Staff at the Metropolitan Expeditionary Learning School in Queens were accustomed to meeting with each other on Zoom, so school leaders figured it would be easy to transition to it for student review sessions or even real-time classes.

But on the very first day of remote learning, some students shared their Zoom links with their friends from other schools, who “bombed” the session with inappropriate photos or flooded the text message part of the platform that allows users to share texts with the whole group.

“Zoombombing is no joke. I don’t think we were ready for that,” sat Pat Finley, one of the school’s co-principals. “If a teacher wants to hold a review session for 100 kids, you just can’t monitor what kids are screenshotting and what’s going on in the chat.”

The vast majority of students at his school did not abuse the platform, Finley stressed. But if a few students share the links with their friends, they can quickly take over the video conference and ruin the experience for dozens or hundreds of other students.

“We’re definitely not doing away with [Zoom], but we have to go back to the drawing board,” he added.

Schools aren’t the only institutions that have struggled with Zoom-related pranks. The restaurant chain Chipotle ended a public Zoom conference after someone began broadcasting pornographic images, and other Zoom-oriented events have faced similar problems.

Still, as schools frantically try to move instruction online, Zoom is an appealing option, since it is easy for anyone with a link and free software to join a given videoconference. About 600,000 people downloaded the Zoom app last Sunday, the New York Times reported.

Stephanie Edmonds, a global history teacher at the Bronx High School for Law and Community Service, was surprised at what happened during her first Zoom class meeting, as students wrote messages in the chat function that lets users type in shared remarks as people are speaking. 

“Some people were in there, and they started writing not so nice things in the chat, or going over my screen, so I had to kick some people out,” she said.

She decided to take precautions the next day. 

“I’m going to put up, ‘If you want to be accepted, you need to put your first and your last name in there,’” Edmonds explained, adding that she would do more research on what kind of controls she could use to prevent others from taking over the meeting. 

As Diamond Skinner wrapped up a unit on civil rights with her middle schoolers at The Computer School on the Upper West Side, she wasn’t fazed when, on the first day of remote learning, her lesson was suddenly interrupted by loud music in the video meeting.

“I still believe in rigor,” she said. “We can’t waste this time.” 

She added, “I immediately knew who it was, so I muted them.”

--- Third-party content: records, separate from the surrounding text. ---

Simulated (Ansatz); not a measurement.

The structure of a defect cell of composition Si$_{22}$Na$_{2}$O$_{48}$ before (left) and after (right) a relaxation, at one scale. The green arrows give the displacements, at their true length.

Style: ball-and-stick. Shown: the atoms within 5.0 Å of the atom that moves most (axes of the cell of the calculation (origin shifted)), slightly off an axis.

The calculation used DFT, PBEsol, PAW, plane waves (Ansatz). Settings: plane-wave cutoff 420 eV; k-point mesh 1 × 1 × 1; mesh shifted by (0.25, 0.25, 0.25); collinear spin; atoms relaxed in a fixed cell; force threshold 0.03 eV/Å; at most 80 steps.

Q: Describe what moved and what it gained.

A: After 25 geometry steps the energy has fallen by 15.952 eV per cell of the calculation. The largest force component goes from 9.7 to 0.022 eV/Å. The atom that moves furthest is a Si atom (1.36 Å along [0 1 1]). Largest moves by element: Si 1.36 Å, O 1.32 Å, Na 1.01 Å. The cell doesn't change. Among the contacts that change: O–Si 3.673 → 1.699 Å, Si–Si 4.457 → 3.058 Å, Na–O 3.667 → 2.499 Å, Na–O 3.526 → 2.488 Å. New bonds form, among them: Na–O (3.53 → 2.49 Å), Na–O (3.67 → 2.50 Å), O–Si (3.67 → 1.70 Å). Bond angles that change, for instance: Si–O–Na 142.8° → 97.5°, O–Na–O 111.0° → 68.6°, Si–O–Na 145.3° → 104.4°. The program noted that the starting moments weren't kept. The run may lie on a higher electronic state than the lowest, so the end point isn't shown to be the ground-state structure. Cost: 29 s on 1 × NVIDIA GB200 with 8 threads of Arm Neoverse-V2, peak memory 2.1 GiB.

The disruption was short-lived. When her students asked where it came from, Skinner told them not to worry about and moved on with teaching. 

“The same kind of techniques I can use in the classroom, I can use online,” Skinner said. 

Sometimes the disruptions were inadvertent. 

Kim Dempsey, a 10th grade chemistry teacher at East Side Community High School, started preparing for remote learning last week, so she had time to play around with Zoom and plan for potential kinks.

From scouring Facebook groups, Dempsey decided it was easier to impose certain restrictions on Zoom instead of Google Meet, such as stopping students from unmuting themselves.

She felt ready for Monday, but while she was sharing a lesson with the 35 students who had logged on, she noticed someone was drawing a line over her screen.

“I sort of said to the whole class, ‘You know guys, I didn’t even know this was possible.’ I think part of it is letting them know, ‘You got me here, guys!’” Dempsey said.

But the culprit, she soon discovered, was her co-teacher drawing a smiley face.

“For the most, part my students were really good,” Dempsey said.